Laurence Miller Gallery is pleased to present BODY OF EVIDENCE, featuring over thirty photographs and works on paper largely drawn from a single Midwest collection. The exhibition explores a wide variety of interpretations and representations of the human body, from procreation to incarceration; from the factual to the fantastic; from humorous to tragic. The pictures, by more than twenty artists, fit into four major themes: Family, Evidence, Individuality, and Performance. Collectively, these diverse representations of the body powerfully intersect with contemporary politics, ethics, and cultural priorities.

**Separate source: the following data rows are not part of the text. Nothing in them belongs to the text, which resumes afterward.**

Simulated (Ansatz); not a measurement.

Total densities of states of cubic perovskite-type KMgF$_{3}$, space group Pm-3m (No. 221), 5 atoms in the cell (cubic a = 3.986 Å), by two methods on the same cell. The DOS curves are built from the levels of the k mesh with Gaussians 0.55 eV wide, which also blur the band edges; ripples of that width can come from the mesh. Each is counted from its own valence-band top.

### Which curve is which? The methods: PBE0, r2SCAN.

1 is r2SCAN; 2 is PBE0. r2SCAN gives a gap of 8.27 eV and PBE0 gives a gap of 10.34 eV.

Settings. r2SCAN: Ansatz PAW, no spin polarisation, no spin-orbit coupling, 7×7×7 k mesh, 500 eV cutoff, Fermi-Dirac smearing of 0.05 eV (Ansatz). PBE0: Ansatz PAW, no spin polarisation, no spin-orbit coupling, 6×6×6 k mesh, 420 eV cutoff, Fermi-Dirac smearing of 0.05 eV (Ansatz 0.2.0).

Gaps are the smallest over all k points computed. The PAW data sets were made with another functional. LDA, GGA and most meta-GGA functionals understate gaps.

Within the idea of family are Cindy Sherman’s self-portrait as a pregnant young woman, originally produced for a Planned Parenthood auction; Sophie Calle’s pair of gravestones, marked MOTHER and FATHER; Diane Arbus’ Jewish Giant, towering over his parents in their modest Bronx apartment; Darrel Ellis’ elusive manipulated portraits of his mother and father; Julie Mack’s portrait of her mother and two brothers on the living room sofa, the father curiously absent.
Merry Alpern’s voyeuristic views, captured through a distant window, reveal drug use and sex acts that could be offered as criminal evidence. In stark contrast is Taryn Simon’s Innocents Project, featuring William Gregory, wrongly convicted of murder and imprisoned for seven years for a crime he did not commit.
Perhaps it is our eyes that convey the most about our individual identity. Witness Bruce Wrighton’s life-size portrait of a glaring parking lot attendant; Clarence John Laughlin’s surreal portrait of a woman’s face merged into a mask; a very early pre-Film Stills Cindy Sherman self-portrait; and Kazuo Sumida’s close-up of a white-skinned Japanese gender-fluid cabaret entertainer.
Performance is a broad category, incorporating a Weegee snap shot of two Society women on their way to an opening at the Metropolitan Opera, confronted by a disheveled drunken woman hired by Weegee to provoke them; a group of Peter Moore documents of performances, including Robert Rauschenberg’s Pelican, in which a man on roller skates attempts to skate around a rink while bearing an open parachute on his back; and two portraits by Denis Darzacq from his series ACT (shorthand for action, actor and activist), in which he collaborated with young adults with bodies challenged by conditions such as Down's Syndrome or cerebral palsy, to enable them to express their own joy and exuberance for life.